CNET Editors' Rating

4.5 stars 1 user review

The Good Deep black levels; 3D pictures are refreshingly free of ghosting; slick design.

The Bad Colours can look inaccurate; not great with standard-definition sources; contrast levels could be better.

The Bottom Line The Sharp Aquos LC-40LE831E LED TV has its plus points, such as its impressive 3D performance. But its 2D picture quality could be better and its Internet features lag behind the competition.

5.5 Overall

Last year, Sharp introduced its innovative Quattron LCD panels, but, in other ways, it fell behind its TV-making rivals -- its 3D models suffered from above-average levels of ghosting around images, and its sets also lacked Freeview HD tuners. The new range, to which the 3D-capable Aquos LC-40LE831E belongs, aims to change all that.

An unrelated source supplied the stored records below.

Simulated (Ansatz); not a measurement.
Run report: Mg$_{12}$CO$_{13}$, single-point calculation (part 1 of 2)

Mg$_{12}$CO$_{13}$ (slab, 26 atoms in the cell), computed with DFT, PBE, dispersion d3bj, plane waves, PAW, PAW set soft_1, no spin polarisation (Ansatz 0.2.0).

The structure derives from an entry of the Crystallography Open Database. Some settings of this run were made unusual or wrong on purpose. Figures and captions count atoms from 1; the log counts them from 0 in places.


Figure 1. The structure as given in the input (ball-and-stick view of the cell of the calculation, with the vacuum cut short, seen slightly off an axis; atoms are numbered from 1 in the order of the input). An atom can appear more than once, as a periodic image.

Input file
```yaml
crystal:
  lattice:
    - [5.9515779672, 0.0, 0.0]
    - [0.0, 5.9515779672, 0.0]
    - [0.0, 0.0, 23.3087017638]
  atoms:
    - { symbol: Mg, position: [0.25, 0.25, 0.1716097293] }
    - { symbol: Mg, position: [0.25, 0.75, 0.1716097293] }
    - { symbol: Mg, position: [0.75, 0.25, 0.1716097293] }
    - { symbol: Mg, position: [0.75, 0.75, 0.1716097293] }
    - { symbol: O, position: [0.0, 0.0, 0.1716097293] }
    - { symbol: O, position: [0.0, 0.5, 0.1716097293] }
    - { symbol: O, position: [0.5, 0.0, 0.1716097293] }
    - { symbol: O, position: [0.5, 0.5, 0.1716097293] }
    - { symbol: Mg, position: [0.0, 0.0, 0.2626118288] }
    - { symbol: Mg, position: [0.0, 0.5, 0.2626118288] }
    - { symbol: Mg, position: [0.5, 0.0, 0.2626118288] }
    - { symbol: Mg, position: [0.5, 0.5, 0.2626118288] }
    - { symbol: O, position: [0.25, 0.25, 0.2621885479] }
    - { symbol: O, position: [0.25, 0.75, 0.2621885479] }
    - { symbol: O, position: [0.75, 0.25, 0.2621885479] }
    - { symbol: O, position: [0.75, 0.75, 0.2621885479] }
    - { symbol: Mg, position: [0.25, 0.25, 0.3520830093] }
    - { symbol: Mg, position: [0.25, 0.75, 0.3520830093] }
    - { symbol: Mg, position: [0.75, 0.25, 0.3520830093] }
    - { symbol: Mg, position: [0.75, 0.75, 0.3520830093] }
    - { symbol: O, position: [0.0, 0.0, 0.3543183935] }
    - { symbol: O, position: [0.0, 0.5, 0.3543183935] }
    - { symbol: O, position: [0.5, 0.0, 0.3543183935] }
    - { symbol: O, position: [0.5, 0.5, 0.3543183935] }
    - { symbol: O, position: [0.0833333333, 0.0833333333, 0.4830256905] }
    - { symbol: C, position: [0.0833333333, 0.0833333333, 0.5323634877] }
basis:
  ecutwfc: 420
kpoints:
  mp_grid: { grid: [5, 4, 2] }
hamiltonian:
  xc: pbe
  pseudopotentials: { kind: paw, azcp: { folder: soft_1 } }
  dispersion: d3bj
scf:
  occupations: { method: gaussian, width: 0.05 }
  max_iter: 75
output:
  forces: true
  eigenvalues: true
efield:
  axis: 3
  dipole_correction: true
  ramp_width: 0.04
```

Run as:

Priced at around £900, this 40-inch, 1080p, LED-illuminated Quattron LCD TV doesn't come cheap, but does its performance justify its high price tag?

Lighting on the edge

The LC-40LE831E uses edge-mounted LED backlighting, so its chassis is pretty much as slim as they come, measuring a mere 33mm deep. It's a good-looking TV when viewed from the front too, thanks to its narrow bezel and the silver strip that runs around the outer edge of the set.

The TV's four HDMI ports are all side-mounted for easy access, while the Scart, component, VGA and composite connections are found on the rear. Sharp has also kitted the TV out with two USB ports, so there's one free if you make use of the bundled Wi-Fi adaptor. The TV comes equipped with an Ethernet port too.

Unlike last year's models, this TV has a Freeview HD tuner so you get access to hi-def services from the BBC, ITV and Channel 4.

The LC-40LE831E also features Sharp's Aquos Net line-up of Internet features. Like similar offerings from Panasonic, Samsung and Sony, it includes support for a number of Internet video services. The presentation is pretty drab, though, and navigating the menus feels more sluggish than it does on other sets.

The line-up of video services is also poor. There's no iPlayer, for example, even though pretty much every other TV manufacturer in the UK now supports it. Instead, you get the likes of YouTube and Dailymotion, along with some more obscure services, such as iConcerts, which shows videos of old music gigs.

The line-up of Internet services is quite poor and the set lacks support for BBC iPlayer.

On the social-networking front, there's only a single app, used to access Twitter. The set does have a full Internet browser, so you can visit pretty much any site on the Web, but Flash isn't supported, the browser is difficult to use via the remote, and Sharp doesn't have a smart-phone app, like Sony does, to help speed up text entry. All in all, Aquos Net is rather disappointing.

The digital-media playback features are better, however. We tried USB playback with a range of formats, including HD MKV files, as well as DivX and Xvid videos, and found the TV had no problem playing any of them. It couldn't find any video content on our network, however.